The competing forces shaping 2030

According to a PwC survey of 10,029 members of the general population-based in China, Germany, India, the UK, and the US

37% are worried about automation putting jobs at risk – up from 33% in 2014.

The potential for digital platforms and AI to underpin and grow the world of work is unbounded. They already play an essential role in the development of all Four Worlds of Work, matching skills to an employer, capital to investor, and consumer to the supplier. This platform layer brings a digital value chain and commoditization and automation of the back office – but comes with warnings. While it can create a thriving marketplace, it can grow to take over the entire economic system. And with platform pervasiveness comes vulnerability to cyber-attacks or wide-scale manipulation. Closely linked to digital is data. How governments, organizations, and individuals decide to share and use it is key to all our worlds – even the most human-centric.

74% are ready to learn new skills or re-train to remain employable in the future.

One clear lesson arises from the analysis: adaptability – in organizations, individuals, and society – is essential for navigating the changes ahead.

It’s impossible to predict exactly the skills that will be needed even five years from now, so workers and organizations need to be ready to adapt – in each of the worlds we envisage. Inevitably, much of the responsibility will be on the individual. They will need not only to adapt to organizational change but be willing to acquire new skills and experiences throughout their lifetime, to try new tasks, and even to rethink and retrain mid-career.

60% think ‘few people will have stable, long-term employment in the future’.

New products and business models develop at lightning speed, far more quickly than regulators can control. Technology encourages the creation of powerful, like-minded, cross-border social ‘bubbles.

Businesses innovate to create personalization and find new ways to serve these niches. There are high rewards on offer for those ideas and skills that best meet what companies and consumers want. But in a world with few rules, the risks are high. Today’s winning business could be tomorrow’s court case.

73% think technology can never replace the human mind.

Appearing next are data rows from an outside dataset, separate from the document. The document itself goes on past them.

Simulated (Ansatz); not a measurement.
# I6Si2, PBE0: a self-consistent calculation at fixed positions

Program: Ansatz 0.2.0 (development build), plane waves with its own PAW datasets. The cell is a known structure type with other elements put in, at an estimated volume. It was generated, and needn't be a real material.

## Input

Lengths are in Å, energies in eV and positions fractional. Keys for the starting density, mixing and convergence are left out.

optimists believe AI could create a world where human abilities are amplified as machines help mankind process, analyze, and evaluate the abundance of data that creates today’s world, allowing humans to spend more time engaged in high-level thinking, creativity, and decision-making.

About the report

We are living through a fundamental transformation in the way we work. Automation and ‘thinking machines’ are replacing human tasks, changing the skills that organizations are looking for in their people. But what will the future look like?

This isn’t a time to sit back and wait for events to unfold. To be prepared for the future, you have to understand it.

 ‘Workforce of the future’ study looks at four possible Worlds of Work for 2030 to help you kick-start your thinking. 

The four worlds of work in 2030

The red world – Innovative Rules

  • The Red World is a perfect incubator for innovation with organizations and individuals racing to give consumers what they want.
  • Digital platforms and technology enable those with winning ideas and allow for specialist and niche profit-markers to flourish. Businesses innovate to create personalization and find new ways to serve these niches.
  • But in a world where ideas rule and innovation outpace regulation, the risks are high. Today’s winning business could be tomorrow’s court case.

 The Blue World – Corporate is king

  • In the blue world, capitalism reigns supreme, it’s where bigger is better.
  • Organizations see their size and influence as the best way to protect their profit margins against intense competition from their peers and aggressive new market entrants.
  • Corporations grow to such a scale and exert such influence, that some become more powerful and larger than national economies. It’s a world where individual preferences take precedent over social responsibility.

The Green World – Companies care

  • This is a world where corporate responsibility isn’t just a nice-to-have but it’s a business imperative.
  • It’s characterized by a strong social conscience, a sense of environmental responsibility, a focus on diversity, human rights, and a recognition that business has an impact that goes well beyond the financial. Workers and consumers demand that organizations do right by their employees and the wider world.
  • Trust is the basic currency underpinning business and employment. Companies have to place their societal purpose at the heart of their commercial strategy.

The Yellow world – Humans come first

  • This is a world where workers and companies seek out greater meaning and relevance in what they do. Social-first and community businesses find the greatest success and prosper.
  • Crowdfunded capital flows towards ethical and blameless brands. It’s a world where workers and consumers search for meaning and relevance from organizations, ones with a social heart.
  • Artisans, makers, and ‘new Worker Guilds’ thrive.
  • It’s a world where humanness is highly valued.